Business Insider's "Most Famous Novel Set in Every State"...

Some of the alternate choices people here are suggesting strike me as famous movies that aren’t as well or as widely known as books: From Here to Eternity, Pat Conroy.

While I have noting against East of Eden, I think The Maltese Falcon is just as, if not more “famous” than the Steinbeck book.

Could be. But there are a lot of well-read people around here. And movies are usually made because the book was popular.

The Business Insider list is of the most famous book set in each state, not the most famous novel. That’s why Walden makes the cut for Massachusetts. It was the OP who specified novels, and I missed that on first reading. I see how it might seem strange to think of Our Town as a book, but that’s how I was exposed to it. I have never seen a stage production of the play.

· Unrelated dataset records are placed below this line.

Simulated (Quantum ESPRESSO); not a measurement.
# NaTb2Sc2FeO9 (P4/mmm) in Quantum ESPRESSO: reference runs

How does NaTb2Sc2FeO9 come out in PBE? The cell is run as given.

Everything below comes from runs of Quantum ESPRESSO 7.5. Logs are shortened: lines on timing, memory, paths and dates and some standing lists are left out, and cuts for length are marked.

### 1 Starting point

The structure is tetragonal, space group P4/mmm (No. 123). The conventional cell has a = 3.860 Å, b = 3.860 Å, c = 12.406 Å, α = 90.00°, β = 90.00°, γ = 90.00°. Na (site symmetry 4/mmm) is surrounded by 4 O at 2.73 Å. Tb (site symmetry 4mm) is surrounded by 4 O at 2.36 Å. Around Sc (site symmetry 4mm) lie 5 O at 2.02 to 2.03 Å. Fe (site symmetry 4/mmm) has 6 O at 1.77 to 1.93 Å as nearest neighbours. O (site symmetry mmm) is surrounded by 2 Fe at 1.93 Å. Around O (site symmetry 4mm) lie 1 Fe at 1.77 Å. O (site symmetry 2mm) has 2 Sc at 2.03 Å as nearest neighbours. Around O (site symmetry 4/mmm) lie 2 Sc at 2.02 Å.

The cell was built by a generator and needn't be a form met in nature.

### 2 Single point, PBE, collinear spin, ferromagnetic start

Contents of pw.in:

Oh, absolutely! But a popular movie adaptation certainly helps make a book much more famous, doesn’t it? If a book is famous, it’s famous, regardless of the reasons.

Humphrey Bogart made Dashiell Hammett’s ***The Maltese Falcon ***a lot more famous than it already was. Marlon Brando made Mario Puzo more famous than he already was. Judy Garland made L. Frank Baum a lot more famous. And the Oscar-winning movie version of ***From Here to Eternity ***definitely helped James Jones sell a lot more books. But Jones’ novel had already won the National Book Award before the movie was made.

But the reasons are almost irrelevant- everyone has heard of those books, and almost everyone has some idea what they’re about. Even if that’s because of movie adaptations, those books are FAMOUS.

I just noticed something: why did Tennessee get two books?

True. The ‘rules’ are hidden from us, and my guess is that East of Eden, and Steinbeck overall, has a much higher California identification than The Maltese Falcon. If you’d asked me where Maltese Falcon was set, I might have said New York as easily as San Francisco.

I think they went to each state, and asked themselves, “What’s the famous book most associated with this state?” rather than taking a list of the most famous novels in order, and then whatever the highest ranking [California]-set book is gets the nod.

Still, I’d have gone with Grapes of Wrath.

I don’t think Little House in the Big Woods is all that well known.

For Wisconsin, I would have gone with Neil Gaiman’s American Gods, or the relatively recentThe Art of Fielding by Chad Harbach.

If we’re looking at any book, not just novels, I would go with Wisconsin Death trip.

This is what I was going to say.

Someone mentioned Sister Carrie for Illinois, but much of that took place in New York.

Good call on books for my native state. Although Laura Ingalls Wilder is hugely popular with young girls (my daughter ate the “Little House” books up in grade school).

And there’s got to be anything better for my favorite state, Washington. Yeah, I’m disqualifying books that are written so badly as to be embarrassing to an entire state.
Hmmm… something from Tom Robbins? (So…Woodpecker or Another Roadside Attraction…?) Or, is Snow Falling on Cedars famous enough?

The movie technically takes place in Kansas but in the book Oz is a very real place and Dorothy never dreams any of it. In subsequent books she goes back to Oz many times.

I’m guessing they gave the book to Kansas because of the movie.

I don’t know anything about her, but I have thought about reading that book. I’m just glad it wasn’t something about Jeffery Dahmer or Ed Gein.

Surely Sinclair Lewis’s Main Street trumps The Virgin Suicides.

Now the movie is how most people are familiar with Dorothy, Oz and so forth. But the books were huge in the early twentieth century.

I wondered about that too; Notion is a better book, I think, but Cuckoo’s Nest is much more well-known…the movie and all that.

I’ve never even heard of the one for Idaho…I’d have thought Angle of repose
SS

I would have thought *The Executioners * (which was made into Cape Fear twice) was more famous than A Walk to Remember for North Carolina.

I would choose the Virginian (over the Laramie Project) for Wyoming, and Executioner’s Song for Utah.

I’m confused because both are on the list. Main Street for Minnesota and The Virgin Suicides for Michigan.

The Jungle is a tough one to argue with for Illinois. However, I was hoping it would be The Man With The Golden Arm.

One’s Minnesota, the other is Michigan, right?